MSU police also joined the race to gather intelligence on student protests and were first in line to respond to demonstrations.
Dick Bernitt was MSU chief of police from 1960 to 1986, and considered most of the young men under his command to be sympathetic with the demonstrators.
He said in the face of spitting, cursing and thrown rocks, the police were extremely well-disciplined in dealing with the masses. Student protesters often claimed police brutality when being restrained at rallies, but Bernitt said it was "bullshit."
Part Three
FBI and The State News
At the same time the FBI entrenched itself in SDS, it also monitored The State News.
Several documents within the "COINTELPRO-NEW LEFT-DETROIT" files show the FBI sent anonymous letters to various State News advertisers because of a Feb. 12, 1969, Page One story headlined, "Counter-demonstrators face Movement; violence averted."

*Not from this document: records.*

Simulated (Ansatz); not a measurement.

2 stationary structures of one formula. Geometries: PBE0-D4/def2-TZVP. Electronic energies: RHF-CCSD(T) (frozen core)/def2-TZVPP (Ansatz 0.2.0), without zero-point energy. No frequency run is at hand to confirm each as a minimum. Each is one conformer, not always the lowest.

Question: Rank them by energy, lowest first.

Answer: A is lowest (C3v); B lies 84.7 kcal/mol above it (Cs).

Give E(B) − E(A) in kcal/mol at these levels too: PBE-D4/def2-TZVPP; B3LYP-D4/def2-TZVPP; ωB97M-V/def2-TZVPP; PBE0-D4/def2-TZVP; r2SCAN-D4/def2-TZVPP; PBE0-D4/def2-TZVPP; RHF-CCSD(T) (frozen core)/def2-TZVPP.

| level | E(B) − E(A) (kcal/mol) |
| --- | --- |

The State News reported a group of counter-demonstrators, mostly athletes, had confronted a rally of protesters at the Administration Building. One of the activists, a black student, took a microphone and said "some jocks were beating up on people last night" and that "(a)ll our brothers are gonna see that we aren't gonna have any more fucking jocks. Any of those mothers want to screw around, we gonna wipe their ass right off this campus."
The FBI responded to the article in an internal document dated Feb. 28, 1969, noting that anonymous letters to State News advertisers should include: "As a patron of your store, I can assure you that I will be no more tolerant of a store that continues to advertise in such a smut sheet." It also instructs the letter to be signed, "A Disgusted Tax Payer and Patron."
Edward Brill, editor in chief of The State News from 1968-69, said the decision to run what the FBI called "vulgar language" was surrounded by a lot of discussion within the newsroom, but ultimately, they ran it.
"We felt that it was important to convey exactly what was being said," Brill said more than 30 years later. "And we probably wanted to be a bit provocative."
"This was a way to get some discussion going and be a little bit in your face with the type of reporting," he said. Brill is now a partner of Proskauer Rose LLP in New York City, one of nation's largest law firms.
Until The State News contacted Brill about the FBI files, he was unaware of the bureau's involvement in the activities of the newspaper.
"I was shocked and outraged," he said of the files. "But I had two opposite feelings: one was outrage at the government for the fact that they were trying to subvert a public institution.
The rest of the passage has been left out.